The Court of Appeal quashed a man's conviction for manslaughter and robbery on Tuesday, after hearing that police had tortured him into confessing the crime.
Keith Twitchell, now 63, from Birmingham had spent 12 years in jail. He was arrested in November 1980, following an armed raid by six men on a West Midlands factory. During the raid a security guard was shot and killed and £11,500 stolen. Twitchell, a father of two, was found guilty of manslaughter and robbery in 1982 and jailed for 20 years at Birmingham Crown Court.
The Court of Appeal heard that after the raid Twitchell, who has always protested his innocence, was arrested and subjected to a three-day interrogation at Willenhall police station. At the time, Twitchell's lawyer Stephen Solley said his client was subjected to a "scenario of torture, which beggars belief".
Twitchell was deprived of his right to see a solicitor and kept naked for part of the interrogation. The day following his arrest, approximately eight or nine police officers handcuffed Twitchell to a chair in the interview room, placed a plastic bag over his head, suffocating him until he agreed to confess and sign a statement. During his "bagging" one officer was alleged to have threatened, "the bastard signs or he goes feet first." Mr. Solley continued, "The procedure was repeated a number of times, until finally his resolve was totally dissolved and he agreed to sign the statement put in front of him." Twitchell's allegations of torture were not heard at his Crown Court trial. Following his release on licence in 1993, Twitchell has campaigned for a re-hearing of his case. His conviction was quashed just a fortnight short of the nineteenth anniversary of his interrogation.

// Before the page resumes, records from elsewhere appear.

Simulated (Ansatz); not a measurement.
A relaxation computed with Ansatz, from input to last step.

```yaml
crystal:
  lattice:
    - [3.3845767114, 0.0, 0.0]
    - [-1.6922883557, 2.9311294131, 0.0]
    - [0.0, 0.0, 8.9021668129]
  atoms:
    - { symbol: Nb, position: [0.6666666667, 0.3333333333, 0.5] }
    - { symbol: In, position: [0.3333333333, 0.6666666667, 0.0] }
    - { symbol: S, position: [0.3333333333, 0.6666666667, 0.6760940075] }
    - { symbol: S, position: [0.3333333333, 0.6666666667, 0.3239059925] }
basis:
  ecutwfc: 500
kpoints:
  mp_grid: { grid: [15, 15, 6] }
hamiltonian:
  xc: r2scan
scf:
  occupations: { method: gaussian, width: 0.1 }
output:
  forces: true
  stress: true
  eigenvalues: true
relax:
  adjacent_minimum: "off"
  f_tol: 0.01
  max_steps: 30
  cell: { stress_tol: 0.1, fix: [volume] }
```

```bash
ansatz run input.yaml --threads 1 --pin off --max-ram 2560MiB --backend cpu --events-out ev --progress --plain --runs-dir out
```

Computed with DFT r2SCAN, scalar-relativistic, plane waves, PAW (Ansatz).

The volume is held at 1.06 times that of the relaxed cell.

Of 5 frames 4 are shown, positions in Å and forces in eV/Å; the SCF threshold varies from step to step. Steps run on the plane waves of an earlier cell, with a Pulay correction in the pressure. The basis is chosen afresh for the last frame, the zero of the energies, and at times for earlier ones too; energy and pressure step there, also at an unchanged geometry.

Twitchell's allegations are one of many against the notorious West Midlands Serious Crime Squad. The squad was disbanded in 1989 after allegations of misconduct stretching back 15 years. It has been the subject of nearly 50 wrongful prosecutions secured by the squad on the basis of false confessions or fabricated evidence. Of these cases, 30 convictions have been overturned by the court of appeal. In another 19, the charges were dropped, the defendants acquitted or the judge directed not guilty verdicts. Another four appeals are pending.
Hearing the appeal, Lord Justice Rose said that the case was yet another "arising from the lamentable history of the now disbanded West Midlands Serious Crime Squad". In the 1980s, he continued, "a significant number of police officers in that squad, some of whom rose to very senior rank, behaved outrageously, and in particular extracted confessions by grossly improper means, amounting in some cases to torture. During the 1990s it has been the melancholy task of this court to examine the safety of many convictions recorded during that period—and approximately 30 have been quashed." But in quashing the conviction Rose said that the court's task was not to find the guilt or innocence of either Twitchell or the police officers, but only to assess whether or not the conviction was safe.
Speaking after the verdict, Twitchell attacked the judges for not examining the squad's activities more broadly. "It's not over now, " he said. "I do believe firmly that if all the evidence that there has been against various members of the serious crime squad was laid together at one trial, like it is with other criminals, they would be found guilty. This does not suit the crown because it would have devastating effects."
Despite a mass of evidence against former officers in the squad, none of them have been successfully prosecuted. Two years ago the appeal court ordered a review of the crown prosecution service's decision not to prosecute four West Midlands officers in the case of Derek Treadaway, who was suffocated to unconsciousness with a plastic bag. Former Detective Inspector John Brown was said to be involved in both Treadaway's and Twitchell's interrogation. Treadaway's conviction was also quashed and he received £50,000 in damages. Twitchell has said that he also intends to sue for compensation.